Sky thanked Shilts for wearing his heart on his sleeve and let him back to his war on greenflies, and turned to Ian Dovaston in South Africa, who sounded to us like a man who needed a break. Soon.

Fabio Capello’s suggestion that tiredness was the reason for his players’ cylinders failing to fire had left Ian feeling a bit irked, and when he spotted footage of two England players having a giggle as they returned to base after the Germany game, well, he was just a little bit more than irked. “Ashley Cole and Ledley King found something to laugh about – but hey, leave them alone, they’re tired, bless their cotton football socks!” You had to hope the cameraman had a hanky handy to wipe the spit from his lens.

Later, Emma Hurd was no less vexed when she reported live from a fence just beside the airport in Johannesburg, where the squad were arriving to leave, if you know what we mean. “It’s been something of a parade of shame here today,” she said, forgetting she wasn’t embedded at Guantanamo Bay, “England joining the USA, South Korea and, indeed, Mexico, who have all headed to the team terminal.”

What most got on Emma’s goat was the England squad would be travelling home “in some comfort”, when they should have been jammed in to the cargo hold, unlike the fans who, presumably at gunpoint, had paid “thousands of pounds to come out here”. This was an oft-repeated point: the farther you had to travel and the more you had to pay the greater the entitlement to see your team win. What chance would that ever give the hosts?

“We saw the players arriving here,” she said, “stepping off the coach, pretty expressionless, carrying their bags, some of them carrying their own pillows – we just saw Jermain Defoe carrying a pillow.”

Jeremy Thompson almost gasped. Woodward and Bernstein, eat yer hearts out.

Over on the BBC, Lee Dixon called for restraint, stressing to the nation that “it’s important we don’t all knee-jerk”.

But the plea fell on deaf ITV ears.

“Has there been any sign of an apology from the England camp?” Adrian Chiles asked Gabriel Clarke, who was still in Rustenburg though the squad was on its way to Heathrow.

“No,” he sighed.

Back in the studio, Andy Townsend’s knees were jerking all over the floor, the gist of his conclusion was England still has the best league in the world so should be overflowing in World Cups. It was the manager’s fault, end of.

Marcel Desailly asked him two pesky questions: (a) how many of the Premier League’s best players are English, and (b) how many Premier League players are in the leading teams at the World Cup – for example, Brazil (none, if you exclude Robinho, which you should), Spain (one, Torres), Germany (none) and Argentina (two, Tevez and Mascherano).
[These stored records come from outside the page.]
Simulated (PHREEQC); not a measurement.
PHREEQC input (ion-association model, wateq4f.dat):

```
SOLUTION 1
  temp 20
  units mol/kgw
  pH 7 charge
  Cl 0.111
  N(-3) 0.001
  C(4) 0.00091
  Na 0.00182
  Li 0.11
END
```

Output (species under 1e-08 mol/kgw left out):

“Yeah, but,” Andy sort of said, ploughing on with his theory that it was all down to Fabio. “That wasn’t an English team! I see them every season in the Champions League pulling up trees! That’s Capello’s philosophy that he’s shoved in to an English team!”

“Mon Dieu,” said Marcel’s face.

It’s as well Andy was busy, otherwise he might have seen the Channel 4 News. “So, another World Cup lurches from Three Lions to Three Turkeys in one seamless wave of media hysteria,” said Alex Thompson. “England are losers, England are average, England are middle-rankers – the stats don’t lie, so let’s get real and cut the hype.”

Veteran football reporter Brian Glanville nodded. “We have no divine right to win the World Cup, I don’t think we’d ever have won it anywhere else but in England,” he said.

Back on Sky they spoke to a butcher. “Everybody’s just low, disappointed, dejected,” he said, the boys had let the country down.

“Which one of them would you like to fillet first?” he wasn’t asked, surprisingly.

Meanwhile, in other World Cup news, the Netherlands and Brazil won.